Monday, March 21, 2011

The Naked Flame: Doukhobors Amuck

"Pagan or passion scorching the screen...a drama of our time!"
The Naked Flame (1964) is a sleazy, vile and exploitative film about the Doukobors...and that's why I love it. It's so bad, it's good. "Filmed in the World's Most Rugged Country" and starring the great Dennis O'Keefe, it focuses on the radical Doukhobors of Banff, Alberta. I guess the B.C. Kootenays were too expensive.

O'Keefe plays a lawyer investigating potential trouble in Little Creek for the Dominion Mining Company. Al Ruscio is the nasty Walter Sorkin, a sunflowerseed-sucking Freedomite who might bomb the mine or send his cult of nubile young women bearing torches and breasts to scare business away.
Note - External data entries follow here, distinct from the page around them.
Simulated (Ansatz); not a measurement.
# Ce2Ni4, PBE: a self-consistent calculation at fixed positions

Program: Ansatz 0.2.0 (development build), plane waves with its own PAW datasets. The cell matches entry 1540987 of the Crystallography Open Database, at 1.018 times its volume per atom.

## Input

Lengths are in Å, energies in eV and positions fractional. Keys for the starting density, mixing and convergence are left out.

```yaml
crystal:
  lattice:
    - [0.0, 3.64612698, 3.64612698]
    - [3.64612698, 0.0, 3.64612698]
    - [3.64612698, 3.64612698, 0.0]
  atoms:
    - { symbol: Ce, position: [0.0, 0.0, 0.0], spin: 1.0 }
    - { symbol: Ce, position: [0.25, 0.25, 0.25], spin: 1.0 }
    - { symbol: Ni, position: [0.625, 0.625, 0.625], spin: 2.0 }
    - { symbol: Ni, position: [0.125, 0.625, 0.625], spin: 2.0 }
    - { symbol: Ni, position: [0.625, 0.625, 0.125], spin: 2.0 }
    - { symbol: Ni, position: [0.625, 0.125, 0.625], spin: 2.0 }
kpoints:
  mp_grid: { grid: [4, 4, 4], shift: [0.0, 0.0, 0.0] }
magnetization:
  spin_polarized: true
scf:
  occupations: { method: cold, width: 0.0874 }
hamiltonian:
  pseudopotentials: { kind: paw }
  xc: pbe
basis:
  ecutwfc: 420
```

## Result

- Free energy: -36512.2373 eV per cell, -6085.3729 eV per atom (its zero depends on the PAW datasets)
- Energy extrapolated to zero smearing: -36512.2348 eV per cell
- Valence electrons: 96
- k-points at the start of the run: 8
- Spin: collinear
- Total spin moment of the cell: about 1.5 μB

Of course, The Naked Flame is low, B movie trash, all "torches and flesh," and any attempt at a fair representation won't be found in the script. The Douks are portrayed as either witless bumpkins or self-interested savages like Sorkin. It's all in good fun and as someone who is of Doukhobor-Freedomite stock, I can appreciate its campy buffoonery. But at the time, it would have increased hostilities and prevented any understanding of what was really happening. For one thing, most of the nudity involved overweight, middle-aged Russian women with gams like swollen turnips and not the slender young beauties portrayed in this film.


I've done a Masters thesis on my Doukhobor roots and I'm currently finishing a novel based on my uncle who blew himself up in 1962 at age seventeen. For all its obvious and hilarious flaws, the film is an invaluable artifact that helps document a unique period that could only ever happen in Canada. "Beware...of...Doukhobors!"